You can’t make this up.

By the way, whenever you mention Bill Gates, people assume you’re talking about progressives. Yet conservatives also deserve credit for this catastrophe. They’re the ones who are constantly going on about the blessings of capitalism and free trade. 

To be fair, a trained economist could probably tell you how we save eight cents per ton by making our Illuminati Burgers out of soy grown with fake Russian dung—assuming stable global markets, of course. But, as everyone without an economics degree knows, global markets aren’t stable. 

To you and me, it’s obviously a bad idea to become dependent on fertilizer imports. It’s obviously a bad idea to become dependent on any import that your people literally can’t live without. Obviously, it’s an especially bad idea when that industry is dominated by a hostile power. Obviously. To you and me, this is all clear as day. But that’s because we’ve never studied economics.

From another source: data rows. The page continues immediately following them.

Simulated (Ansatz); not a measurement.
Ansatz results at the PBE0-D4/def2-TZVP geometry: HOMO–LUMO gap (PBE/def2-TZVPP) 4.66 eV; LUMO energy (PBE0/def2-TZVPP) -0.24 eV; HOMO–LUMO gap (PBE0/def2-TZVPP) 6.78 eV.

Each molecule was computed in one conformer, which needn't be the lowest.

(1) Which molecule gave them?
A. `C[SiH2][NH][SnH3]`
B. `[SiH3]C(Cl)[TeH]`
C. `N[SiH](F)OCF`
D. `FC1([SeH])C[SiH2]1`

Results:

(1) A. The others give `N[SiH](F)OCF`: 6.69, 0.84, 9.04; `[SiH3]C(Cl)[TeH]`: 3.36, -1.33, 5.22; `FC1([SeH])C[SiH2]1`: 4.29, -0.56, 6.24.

“Aha!” the economists cry. “It would have been fine, though, if we’d only kept up peaceful relations with Russia.” Well, I doubt that. But let’s say they’re right, just for the sake of argument. Haven’t those economists been feeding from the same trough as the foreign-policy hawks—the ones who’ve been urging the United States to invade Russia since 1947?

Neoliberals argue that, the more dependent nations become on a global supply chain, the less likely we are to start World War III. You don’t bite the hand that feeds you; so, as long as we’re all feeding each other, we should be fine. Yet not only did that fail in practice, it wasn’t even our working theory.

For decades, the elites of both parties been advocating for both “free trade” and “wars of democracy.”  We became more dependent on the nations we intended to invade. We fed the crocodile, hoping it wouldn't eat us next. Honestly, the Gateses and the Kochs and the Clintons and the Bushes might as well have walked around Indiana setting wheat fields on fire, for all the good they did us.

This is why I say all conspiracy theories are nonsense. There’s no secret cabal of the rich and powerful controlling human affairs. There is a cabal, of course, and they do control human affairs. But it’s not a secret. They go on TV and brag about it.

We invent these fantasies about an omniscient, omnipotent elite because the truth is so much more terrible: our rulers have no earthly idea what they’re doing. There are no satanic pedophiles, no chemtrails, no alien overlords. There’s no false flag, no second gunman. There’s just Bill Gates standing in an empty warehouse holding a Tofurky sandwich going, “C’mon, try it. You’ll like it. Honestly.”

The good news is that, while the food crisis may squeeze us, we’ll get through it all right. Most of our fertilizer imports come from Canada. Bear these two things in mind, though.

First, because there’s a global fertilizer deficit, we’ll be competing with every other country for the remaining supply. For instance, Brazil imports over 40 percent of its potash directly from Russia. American farmers are now going to be locked in a bidding war with Brazilian farmers for Canada’s exports. We may not starve, but they might go broke.

Second, American farmers will win. But that means millions of hungry families in Brazil and other developing countries. Our neoliberal empire is bad for Americans; for the Third World, it’s absolutely devastating—and not for the first time. Remember this every time some big-brain says we need to trust “the experts” (or, better yet, “the adults”). The experts are wrong. In fact, they’re not even experts. They understand economics even less than we benighted laymen. And there’s the rub. You can read a whole library’s worth of books on Newton and Einstein and Hawking, but you’ll never be a physicist if you can’t grasp the first principle: what goes up must come down.